Archive for June, 2017

SEC Disgorgement Constitutes a Penalty – How Far Will the Argument Go?

Wednesday, June 28th, 2017

By: Carol Gerner

On June 5, 2017, Justice Sotomayor delivered the unanimous opinion in Kokesh v. SEC, 2017 U.S. LEXIS 3557 (June 5, 2017), holding that disgorgement collected by the Securities and Exchange Commission (SEC) constitutes a “penalty” under 28 U.S.C. §2462,[1] and thus subject to a five-year statute of limitations. In a relatively short, but thorough opinion, the Court overturned a Tenth Circuit decision finding that disgorgement was not properly characterized as a penalty within the federal statute and therefore not subject to the limitation period.

In the underlying case, the SEC sought civil monetary penalties, disgorgement, and an injunction barring Charles Kokesh, the owner of two investment-adviser firms, from violating securities laws in the future. After a 5-day trial, a jury found that Kokesh’s actions violated various securities laws. As to civil penalties, the district court determined that the 5-year limitations period precluded any penalties for misappropriation of funds prior to October 27, 2004 (i.e., prior to the date the Commission filed the complaint), but ordered a civil penalty of $2.3 million for the amounts Kokesh received during the limitations period. Regarding the Commission’s request for a $34.9 million disgorgement judgement ($29.9 million of which resulted from violations outside the limitations period) the court agreed with the Commission that because disgorgement was not a “penalty ” within the meaning of §2462, no limitation period applied. The court thereafter entered a disgorgement judgment in the amount of $34.9 million. On appeal, the Tenth Circuit affirmed, agreeing with the district court that disgorgement was not a penalty or a forfeiture, and therefore, the statute of limitations did not apply to the SEC’s disgorgement claims.

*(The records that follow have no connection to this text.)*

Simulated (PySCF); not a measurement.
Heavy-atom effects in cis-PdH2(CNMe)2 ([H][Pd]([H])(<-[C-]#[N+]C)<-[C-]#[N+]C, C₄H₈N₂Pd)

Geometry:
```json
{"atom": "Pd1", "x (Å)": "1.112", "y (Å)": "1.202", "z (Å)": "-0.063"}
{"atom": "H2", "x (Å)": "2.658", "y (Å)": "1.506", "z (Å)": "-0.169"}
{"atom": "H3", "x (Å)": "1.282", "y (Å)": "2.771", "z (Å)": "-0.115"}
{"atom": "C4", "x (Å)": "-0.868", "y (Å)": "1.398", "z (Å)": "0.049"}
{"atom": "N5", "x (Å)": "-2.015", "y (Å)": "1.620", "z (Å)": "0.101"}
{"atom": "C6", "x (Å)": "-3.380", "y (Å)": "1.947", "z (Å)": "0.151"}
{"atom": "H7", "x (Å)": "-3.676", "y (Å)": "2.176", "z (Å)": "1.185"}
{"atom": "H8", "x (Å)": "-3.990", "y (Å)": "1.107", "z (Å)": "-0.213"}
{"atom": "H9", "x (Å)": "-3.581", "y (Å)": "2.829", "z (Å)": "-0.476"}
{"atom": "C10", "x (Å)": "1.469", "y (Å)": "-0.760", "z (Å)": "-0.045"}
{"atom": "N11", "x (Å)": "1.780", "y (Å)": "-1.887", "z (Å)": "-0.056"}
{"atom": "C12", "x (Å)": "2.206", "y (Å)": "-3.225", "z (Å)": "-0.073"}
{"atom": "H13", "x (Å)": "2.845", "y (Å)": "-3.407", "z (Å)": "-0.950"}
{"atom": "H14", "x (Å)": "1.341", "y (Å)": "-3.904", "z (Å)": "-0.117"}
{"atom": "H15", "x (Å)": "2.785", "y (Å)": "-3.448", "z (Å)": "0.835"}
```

Thereafter, the Supreme Court granted certiorari to resolve disagreement among the Circuits regarding whether disgorgement claims in SEC proceedings were subject to the 5-year limitations period.  Applying legal principles governing the interpretation and meaning of a “penalty,” the court articulated three reasons why it concluded that SEC disgorgement constituted a penalty within the meaning of §2462. First, SEC disgorgement is imposed by the courts as a consequence for violating “public laws.” Second, SEC disgorgement is imposed for punitive purposes. Third, in many cases SEC disgorgement is not compensatory. Thus, the Court reasoned that SEC disgorgement “bears all the hallmarks of a penalty: It is imposed as a consequence of violating a public law and it is intended to deter, not to compensate.”

Since the Kokesh decision arose out of an SEC enforcement action, its impact will likely be seen in how the SEC chooses its targets for future enforcement actions. It remains to be seen, however, whether similar arguments that disgorgement is a penalty will be raised in other contexts. For example, the issue is often raised in insurance coverage disputes between insurers and insureds, as claims seeking disgorgement are generally not covered. Whether courts will be receptive to similar arguments in other contexts is an area insurers and their counsel should continue to monitor.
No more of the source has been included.